DEPS: Test NEP 50 #55739

mroeschke · 2023-10-27T21:54:08Z

mroeschke · 2023-10-28T01:04:44Z

@seberg could use your insight to with this behavior

In [1]: import pandas as pd

In [2]: import numpy as np

In [3]: np._set_promotion_state("weak")

In [11]: lib.maybe_convert_objects(np.array([np.int64(0)], dtype=object))
---------------------------------------------------------------------------
OverflowError                             Traceback (most recent call last)
Cell In[11], line 1
----> 1 lib.maybe_convert_objects(np.array([np.int64(0)], dtype=object))

File ~/pandas/_libs/lib.pyx:2601, in pandas._libs.lib.maybe_convert_objects()
   2599 
   2600                 if ((seen.uint_ and seen.sint_) or
-> 2601                         val > oUINT64_MAX or val < oINT64_MIN):
   2602                     seen.object_ = True
   2603                     break

OverflowError: Python int too large to convert to C long

IIRC oUINT64_MAX and oINT64_MIN are originally C Ints

pandas/pandas/_libs/util.pxd

Lines 10 to 14 in 984d755

    
           INT64_MIN, 
        
           UINT8_MAX, 
        
           UINT16_MAX, 
        
           UINT32_MAX, 
        
           UINT64_MAX,

being cast to Numpy ints.

pandas/pandas/_libs/lib.pyx

Lines 143 to 145 in 984d755

    
           object oINT64_MAX = <int64_t>INT64_MAX 
        
           object oINT64_MIN = <int64_t>INT64_MIN 
        
           object oUINT64_MAX = <uint64_t>UINT64_MAX

I am not exactly sure, but is val a numpy int64 being cast here?

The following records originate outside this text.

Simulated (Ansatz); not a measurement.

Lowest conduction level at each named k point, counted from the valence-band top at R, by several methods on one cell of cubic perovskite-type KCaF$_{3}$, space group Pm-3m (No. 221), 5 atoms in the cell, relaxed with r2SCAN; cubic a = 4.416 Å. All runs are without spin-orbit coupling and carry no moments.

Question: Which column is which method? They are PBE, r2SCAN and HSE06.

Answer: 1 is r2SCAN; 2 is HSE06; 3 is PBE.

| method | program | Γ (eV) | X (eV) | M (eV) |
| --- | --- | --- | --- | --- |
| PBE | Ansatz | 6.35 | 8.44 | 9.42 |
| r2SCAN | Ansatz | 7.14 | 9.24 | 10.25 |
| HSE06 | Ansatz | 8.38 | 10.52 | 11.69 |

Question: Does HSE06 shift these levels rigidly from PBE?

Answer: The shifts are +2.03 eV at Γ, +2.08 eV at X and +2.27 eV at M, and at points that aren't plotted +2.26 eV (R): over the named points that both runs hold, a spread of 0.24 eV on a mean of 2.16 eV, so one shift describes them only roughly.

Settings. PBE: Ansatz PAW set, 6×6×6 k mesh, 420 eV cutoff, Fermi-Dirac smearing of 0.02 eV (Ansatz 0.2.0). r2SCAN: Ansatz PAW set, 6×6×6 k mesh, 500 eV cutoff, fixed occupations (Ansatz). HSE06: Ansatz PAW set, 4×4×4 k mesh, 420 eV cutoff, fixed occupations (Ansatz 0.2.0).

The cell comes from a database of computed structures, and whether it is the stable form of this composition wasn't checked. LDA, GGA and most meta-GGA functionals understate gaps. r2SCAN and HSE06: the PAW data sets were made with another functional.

seberg · 2023-10-28T07:12:58Z

@mroeschke the problem is promotion, normally promotion will convert the python int to the existing version in binary ops. That said, the NumPy dev branch has additional logic in place to allow comparisons to always succeed.

mroeschke · 2023-10-30T18:10:27Z

That said, the NumPy dev branch has additional logic in place to allow comparisons to always succeed.

OK great! This is definitely more convenient behavior

mroeschke · 2023-10-30T18:13:51Z

Also, if we have a dependency (pytables) that uses non-NEP 50 compatible behavior and we make pandas NEP 50 compatible, would you recommend using _set/get_promotion_state around the calls that rely on old promotion rules?

lithomas1 · 2023-11-06T17:09:23Z

OK, I went and dug into a couple tests and it looks like we might be failing some tests because of the new rules such as uint64 * int64 = float64.

I guess we could fix it by trying to cast to the Series/Index dtype inside arithmetic operations.

seberg · 2023-11-06T17:25:08Z

the new rules such as uint64 * int64 = float64

Just to note, that rule is not new (everyone hates it). What is new, though is that if you have have uint64 or int64 be a 0-D object, it was previously cast. Which is what you still get, but only if it is a Python integer.

lithomas1 · 2023-11-08T00:09:18Z

the new rules such as uint64 * int64 = float64

Just to note, that rule is not new (everyone hates it). What is new, though is that if you have have uint64 or int64 be a 0-D object, it was previously cast. Which is what you still get, but only if it is a Python integer.

That makes sense, the failing test I was looking at was doing something like

pd.Index([1,2,3], dtype="uint64") * np.int64(3)

This is kind of a funky case. Normally, I think it might be OK to just follow the NEP 50 changes (and change the tests), since I think users will also expect Index/Series arithmetic to follow numpy semantics. As Sebastian mentions above, you already get float64 if you multiply by something like ``np.array([3], dtype="int64")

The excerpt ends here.